Mrs. S Radha, Retd as Controller
Controllerate of Quality Assurance(Fire Fighting Equipment), Pune

1. Over the years, Quality has come a long way from being known for “Defect Reduction” to being the “Buying Standard”.

2. When our Prime Minister in his maiden Independence Day speech from Red Fort exhorted the Indian industry to adopt “Zero Defect & Zero Effect” policy – Quality Management & Environmental Management, he articulated Quality as the national culture.

3. Zero Defect state means reaching a defect less state of operation. This is an ideal state but achievement is elusive. Even a Six Sigma level of operation can result in 3.4 Defects in a Million Opportunities.
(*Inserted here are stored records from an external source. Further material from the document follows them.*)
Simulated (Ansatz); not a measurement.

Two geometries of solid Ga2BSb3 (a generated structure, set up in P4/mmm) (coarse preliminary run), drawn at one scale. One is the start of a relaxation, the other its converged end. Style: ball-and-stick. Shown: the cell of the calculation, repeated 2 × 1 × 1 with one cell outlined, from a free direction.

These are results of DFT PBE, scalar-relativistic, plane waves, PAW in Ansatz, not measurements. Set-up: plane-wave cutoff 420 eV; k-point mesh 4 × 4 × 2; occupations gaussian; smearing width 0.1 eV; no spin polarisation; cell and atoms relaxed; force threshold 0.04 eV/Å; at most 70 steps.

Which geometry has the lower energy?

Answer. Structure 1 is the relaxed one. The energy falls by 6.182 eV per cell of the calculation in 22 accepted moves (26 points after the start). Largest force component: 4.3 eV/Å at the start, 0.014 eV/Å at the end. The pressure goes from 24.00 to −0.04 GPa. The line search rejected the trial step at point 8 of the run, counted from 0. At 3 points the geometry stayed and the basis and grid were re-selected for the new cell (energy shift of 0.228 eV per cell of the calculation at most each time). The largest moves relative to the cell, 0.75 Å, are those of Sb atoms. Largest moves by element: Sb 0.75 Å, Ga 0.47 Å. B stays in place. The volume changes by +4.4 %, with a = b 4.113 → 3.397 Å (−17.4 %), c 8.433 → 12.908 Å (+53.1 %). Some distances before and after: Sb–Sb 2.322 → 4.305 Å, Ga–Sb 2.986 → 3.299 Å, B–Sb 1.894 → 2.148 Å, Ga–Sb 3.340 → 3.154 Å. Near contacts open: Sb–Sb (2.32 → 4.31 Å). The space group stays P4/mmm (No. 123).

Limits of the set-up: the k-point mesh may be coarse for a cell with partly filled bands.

4. Why is it so difficult to achieve the desired Quality level? Because, Quality does not happen by accident. It has to be planned for. Quality, like a baby, is to be conceived and nurtured, built in to the product / service through defining the parameters, designing the processes and determining the control measures. Will this assure with confidence that the equipment would render its expected function effectively at the time of calling, always, every time? If so, why do Customers lack satisfaction and confidence in the equipment that was procured on the basis of Quality guarantee?

5. The perceptions and expectations of customers from the term “Quality” are changing by the day. The customer is not contended with the Quality of equipment supplied on receipt alone. The same level of functionality, performance and conformance is expected throughout the life cycle of the product with the least down time in use.

6. Quality & Reliability, though often used interchangeably and together, are not the same. Quality is the degree of conformance to a specification or a product requirements, whereas, Reliability is the probability that the product will perform its intended functions for the specified interval of time under the stated conditions of use.

7. Individual components making up a complex aggregate influence its Reliability. However, in the absence of system level Reliability data, component level Mean Time Between Failures (MTBF) figures stipulated by the manufacturers do not help. Building Reliability during design and development of a product alone is not enough. It is equally important to stipulate the mechanisms for prediction / estimation and demonstration of the designed Reliability. Historically, Reliability has been viewed as an in-exact science. Recent advancements in Reliability Demonstration Methods have transformed the so called probabilistic Reliability into deterministic Reliability.

8. Standards for Quality Management     Standards are a benchmark for comparison to identify variations and are tools for narrowing down dispersions. Such standards for product parameters are very easy to visualize and comprehend, thereby making it effective. When it was realized that the product quality was to be substantiated by a certificate of consistency, the standards for systems and processes that yield the products were born.

9. Popular among these are standards for Quality Management Systems (ISO 9001:2016), Environmental Management Systems (ISO 14001:2015), Occupational Health & Safety (ISO 45001:2018) and even the guideline standard for Social Responsibility (ISO 26000:2010). The remarkable aspect of all these standards is the Risk based Approach which makes it binding on the Organizations to go through the Failure Mode Effects Analysis (FMEA) as a way of life. There are also widely used function specific standards like, Corporate Governance of Information Technology (ISO/IEC 38500:2008), Risk Management ISO Guide (73: 2009) and Industry specific standards like AS 9100, IATF 16949.

10. Contemporary Quality Management    The last century saw the Quality Management efforts evolve from “Role based” when it was confined to the Inspection or Quality Control Dept. to “Requirement based” since managing the Process yields qualitative results. It was widely recognized that the lasting culture of innovating for Quality has to be “People based”.

11. During the last decade or so, we have gained expertise in collating and analyzing the data collected from the manufacturing processes. This gives a whole new meaning to Statistical Process Control rendering it accurate and result oriented. The role of current day Quality professionals lies in identifying mechanism and check points for data capture for Statistical Process Control and running the PDSA cycles based on the measurements.

12. Quality will remain the international business language for worldwide trade networks as the distinguishing aspect among competing products & services. Accordingly, Quality Management will continue to play its crucial role by moving beyond traditional methods and employing innovative strategies by adapting to the changed environment.

13. Future role of today’s Quality Managers will be functioning as internal consultants to establish standards, processes and control measures, carry out Risk analysis of process, measure and improve Reliability and train the personnel in leveraging the information systems to analyse the process data for early trends to implement corrective and improvement measures.